Show that if p is a prime such that there is an integer $b$ with $p = b^2 + 4$, then $Z[ \sqrt{p}]$ is not a unique factorization domain.

Question

I feel like the trick is to find an appropriate integer $a$ and then get $(a + \sqrt{b^2 + 4})(a - \sqrt{b^2 + 4}) = a^2 - b^2 + 4$ such that $a + \sqrt{b^2 + 4}$ and $a - \sqrt{b^2 + 4}$ are irreducible in $Z[\sqrt{p}]$ but $a^2 - b^2 + 4$ has another irreducible factor, but I am having trouble coming up with such an example.

Answer 1

Notice that $b^2 = b\cdot b$ and $$b^2 = (\sqrt{p}-2)\cdot (\sqrt{p}+2)$$

We know that $\sqrt{p}\pm 2\neq b$ since $b$ is an integer and $p$ is a prime. If $p\not =5$, then $\sqrt{p}\pm2$ is not a unit and so our conclusion follows.
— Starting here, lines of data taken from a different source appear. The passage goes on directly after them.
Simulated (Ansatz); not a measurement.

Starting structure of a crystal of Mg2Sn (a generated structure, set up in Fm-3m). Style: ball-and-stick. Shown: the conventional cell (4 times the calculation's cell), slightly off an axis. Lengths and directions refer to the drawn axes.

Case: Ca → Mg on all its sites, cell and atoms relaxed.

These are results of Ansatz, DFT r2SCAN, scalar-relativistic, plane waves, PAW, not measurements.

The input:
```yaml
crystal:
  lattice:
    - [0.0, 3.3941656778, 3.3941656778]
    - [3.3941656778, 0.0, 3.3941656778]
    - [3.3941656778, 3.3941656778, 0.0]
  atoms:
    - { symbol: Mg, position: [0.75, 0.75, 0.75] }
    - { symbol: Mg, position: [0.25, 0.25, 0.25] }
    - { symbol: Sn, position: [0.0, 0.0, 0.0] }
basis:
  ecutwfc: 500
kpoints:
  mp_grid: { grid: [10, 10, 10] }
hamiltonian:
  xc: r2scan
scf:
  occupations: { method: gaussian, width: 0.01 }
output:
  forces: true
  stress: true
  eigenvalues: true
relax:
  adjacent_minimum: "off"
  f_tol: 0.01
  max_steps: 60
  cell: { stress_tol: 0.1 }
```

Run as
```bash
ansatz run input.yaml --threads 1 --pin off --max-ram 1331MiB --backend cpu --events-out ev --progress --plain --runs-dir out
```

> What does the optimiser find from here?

If $p=5$, then $-4 = -2\cdot 2 = (\sqrt{5}-3)\cdot (\sqrt{5}+3)$, and so the statement holds

Answer 2

So since $p = b^2 + 4$ we know $p \geq 4$ and in particular $p \neq 2$ and hence $p$ is odd. Therefore since $p = b^2$ mod $4$ we see that $p = 1$ mod $4$. Let $p = 1 + 4k$ then the polynomial $x^2 + x - k = x^2 + x \frac{1 - p}{4} = (x + \frac{1 + \sqrt{p}}{2})(x + \frac{1 - \sqrt{p}}{2})$. So $x^2 + x - k = x^2$ is reducible in $\mathbb{Q}(\sqrt{p})$ but not $\mathbb{Z}(\sqrt{p})$. Therefore $\mathbb{Z}(\sqrt{p})$ is not a UFD by Gauss's Lemma.